The European Central Bank is likely to cut interest rates next year, which could have far-reaching consequences for investors worldwide, predicts the CEO of one of the world’s largest independent financial advisory asset management and fintech organizations.
Nigel Green of deVere Group’s comments come as ECB Board member, Isabel Schnabel, who has previously been one of the most hawkish of the Board, told Reuters on Tuesday that given a “remarkable” fall in inflation, the central bank can now take rate hikes off the table.
Euro zone inflation fell to 2.4% last month, down from above 10% a year earlier.
He comments: “When the hawks turn dovish, and as inflation falls to within touching distance, it is reasonable to assume that the ECB will start to cut rates.
“We now expect this to begin in the first quarter of 2024.”
If the ECB decides to cut interest rates, European investors are likely to experience both challenges and opportunities.
“On the one hand, lower interest rates can boost economic growth, leading to increased corporate profits and potentially higher stock prices.
“However, on the downside, savers and bond investors could face diminished returns. The repercussions of ECB interest rate cuts extend beyond Europe, influencing global bond markets.
“As the ECB lowers rates, it can be expected to trigger a broader trend of falling yields in bond markets worldwide.
“Fixed-income investors across the globe, seeking higher returns, may shift their attention to riskier assets.”
Another channel through which the ECB’s policy decisions affect global investors is currency markets. A rate cut by the ECB is likely to lead to a depreciation of the euro against other major currencies.
This can impact international investors holding euro-denominated assets, either positively or negatively, depending on their exposure and hedging strategies. For instance, European exporters may benefit from a weaker euro as it makes their goods more competitive in global markets.
Equity markets around the world are, of course, closely interconnected, and changes in one major economy can have ripple effects globally.

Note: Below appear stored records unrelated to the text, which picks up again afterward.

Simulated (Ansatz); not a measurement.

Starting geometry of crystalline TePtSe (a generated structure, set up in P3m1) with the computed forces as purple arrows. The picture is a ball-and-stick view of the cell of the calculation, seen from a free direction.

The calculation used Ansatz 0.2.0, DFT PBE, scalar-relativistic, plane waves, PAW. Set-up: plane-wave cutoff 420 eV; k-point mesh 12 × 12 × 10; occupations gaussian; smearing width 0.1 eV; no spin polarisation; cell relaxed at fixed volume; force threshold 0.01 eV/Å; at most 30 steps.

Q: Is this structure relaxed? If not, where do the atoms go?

“A rate cut by the ECB could be expected to inject liquidity into financial markets, leading to a surge in equity prices. International investors could find opportunities for capital appreciation, especially in sectors that are sensitive to interest rates, such as real estate and utilities.”
Nigel Green concludes: “We now expect that the ECB could be among the first of the major central banks to start cutting interest rates in the first quarter of 2024.
“Investors across the globe will be closely monitoring developments and potentially adjusting their strategies to adapt to the evolving economic landscape.”